Meet your friendly neighborhood webslingers
It’s not a stretch to say that most superhero movies are animated. Sure, they have live actors in them and the art is largely photorealistic renderings of comic book art, but there are teams and teams of animators, designers, and other artists that bring these films to life for all audiences to enjoy.
Effects are so expected now that they don’t seem especially special. In fact, the most special of special effects are practical. We so seldom see something actually created, or done, that it’s become a novelty.
When Disney announced a new “live action” version of The Lion King, reasonable people scoffed—not just because it’s completely unnecessary, but because it’s no less animated than the original.
And so drawing a distinction between an Avengers film and the latest Marvel/Sony superhero joint Spider-Man: Into the Spider-Verse by calling one animated and the other live action is a little silly.
If anything, Spider-Man: Into the Spider-Verse is simply a more stylized form of animation. Beyond that, the film is as funny, creative, and entertaining as any Marvel film to date (and significantly better than most Sony pictures of late). In fact, Spider-Man: Into the Spider-Verse may rank in the upper echelons of any Marvel film. It’s that good.
The film begins with Peter Parker (Chris Pine), who recaps everything we already know: radioactive spiders, Uncle Ben, Aunt May, Mary Jane, Green Goblin, awkward dancing, etc. This version of Spider-Man isn’t the goofy teen that disintegrated at the end of the last Avengers movie. He’s more the Sam Raimi/Toby McGuire Spider-Man that was the focus of two of the best superhero movies ever made, long before superheroes shared cinematic universes.

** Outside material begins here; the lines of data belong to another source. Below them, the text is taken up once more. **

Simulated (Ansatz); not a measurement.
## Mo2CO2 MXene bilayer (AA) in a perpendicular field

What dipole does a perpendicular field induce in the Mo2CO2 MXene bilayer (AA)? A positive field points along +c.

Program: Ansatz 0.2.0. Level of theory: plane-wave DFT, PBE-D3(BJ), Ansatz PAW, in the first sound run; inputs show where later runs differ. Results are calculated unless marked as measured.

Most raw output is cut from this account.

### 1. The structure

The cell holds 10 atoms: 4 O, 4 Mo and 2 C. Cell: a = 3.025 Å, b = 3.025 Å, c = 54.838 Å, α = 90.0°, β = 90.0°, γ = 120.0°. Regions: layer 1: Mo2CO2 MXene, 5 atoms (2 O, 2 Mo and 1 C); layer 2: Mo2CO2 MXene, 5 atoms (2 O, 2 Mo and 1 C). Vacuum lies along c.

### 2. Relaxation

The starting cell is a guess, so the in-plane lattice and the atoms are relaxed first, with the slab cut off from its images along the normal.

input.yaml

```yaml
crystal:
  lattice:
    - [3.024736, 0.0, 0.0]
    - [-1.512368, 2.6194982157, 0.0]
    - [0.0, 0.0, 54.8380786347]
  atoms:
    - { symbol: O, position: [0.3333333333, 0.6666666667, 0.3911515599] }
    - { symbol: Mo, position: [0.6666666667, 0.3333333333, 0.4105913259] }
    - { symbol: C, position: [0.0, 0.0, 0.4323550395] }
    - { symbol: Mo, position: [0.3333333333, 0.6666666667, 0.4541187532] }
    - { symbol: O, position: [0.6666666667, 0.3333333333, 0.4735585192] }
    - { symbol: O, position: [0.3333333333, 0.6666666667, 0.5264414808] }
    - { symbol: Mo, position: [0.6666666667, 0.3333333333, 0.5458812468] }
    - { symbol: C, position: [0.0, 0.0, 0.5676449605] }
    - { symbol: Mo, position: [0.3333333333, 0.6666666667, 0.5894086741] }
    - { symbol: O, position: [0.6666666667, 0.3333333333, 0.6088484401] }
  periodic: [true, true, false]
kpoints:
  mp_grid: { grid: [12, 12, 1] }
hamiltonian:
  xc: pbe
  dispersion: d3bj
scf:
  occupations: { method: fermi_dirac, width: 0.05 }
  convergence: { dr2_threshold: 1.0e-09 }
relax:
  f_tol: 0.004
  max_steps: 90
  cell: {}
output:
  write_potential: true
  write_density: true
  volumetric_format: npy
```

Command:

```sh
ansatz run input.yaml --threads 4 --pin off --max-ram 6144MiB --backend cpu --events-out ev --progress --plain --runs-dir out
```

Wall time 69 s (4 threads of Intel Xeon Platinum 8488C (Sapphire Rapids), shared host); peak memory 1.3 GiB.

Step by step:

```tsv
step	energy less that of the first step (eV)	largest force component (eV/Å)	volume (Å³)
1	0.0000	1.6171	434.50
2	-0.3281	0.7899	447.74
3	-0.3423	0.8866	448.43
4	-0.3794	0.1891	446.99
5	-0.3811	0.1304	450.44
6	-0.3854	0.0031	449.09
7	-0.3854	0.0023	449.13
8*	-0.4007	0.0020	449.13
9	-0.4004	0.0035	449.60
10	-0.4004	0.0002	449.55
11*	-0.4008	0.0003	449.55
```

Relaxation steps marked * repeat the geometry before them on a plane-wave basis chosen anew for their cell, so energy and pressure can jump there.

But Peter Parker isn’t the focus of the film. Instead, this film focuses on a young Miles Morales (Shameik Moore), a future Spider-man in the making. In case you haven’t heard, there are lots of Spider-Men in the Spider-Verse.
The film takes the notion of the infinite universes theory and runs with it. Kingpin, Spider-Man villain and absolute unit, has bankrolled a particle accelerator that is capable of opening doors to parallel universes. After Miles has his own encounter with a super-spider, he accidentally stumbles onto the experiment, which brings many different Spider-People into Miles’ universe.
There’s Peter B. Parker (Jake Johnson), a middle aged, divorced, overweight Spider-Man, Gwen Stacy (Hailee Stanfield) as Spider-Woman, Spider-Man Noir (Nick Cage), a black and white Spider-Man from 1933, Penii Parker (Kimiko Glenn), an anime version of the character featuring a middle school girl with a robot, and Spider-Ham (John Mulaney), an anthropomorphic pig with characteristics of a Warner Brothers cartoon.
The multiple Spider-Folk have to race against time to return to their own universe and stop Kingpin from destroying his own.
Spider-Man: Into the Spider-Verse is so good that it’s hard to know where to start. The animation, for instance, is stunning. It features a textured comic book design in a 3D world, what you would imagine the world would look like if you stepped inside a comic book panel.
This is a new technique, developed for the film, where CGI works in concert with more traditional methods, making it look both hand drawn and computer rendered. It’s an artistic achievement that can’t be overstated.
Even within the film, which had its own revolutionary design for in world characters, the animators had to adapt the style of accommodate different comic types from other universes, with using art styles from anime to noir to classic cartoon, all integrated seamlessly within the same story.
It’s a wonder to behold.
But beyond just the animation, the story is tight and emotional and funny, effortlessly acted and performed by a supremely talented cast, including those listed above as well as Lily Tomlin, Natalie Morales, Live Schreiber, Zoe Kravitz, and Mahershala Ali just to name a few. If you are a comic book fan, an action movie fan, or just a fan of good movies, I can’t imagine a reason why you wouldn’t want to see this film.
Of course, there is someone, somewhere talking about the glut of superhero films and franchises that saturate the marketplace and take studio dollars from other, potentially more original films.
It’s a valid point, to be sure, but maybe it should be one saved for Aquaman or the next Marvel Cinematic Universe vehicle.
Spider-Man: Into the Spider-Verse is good enough to transcend such talk.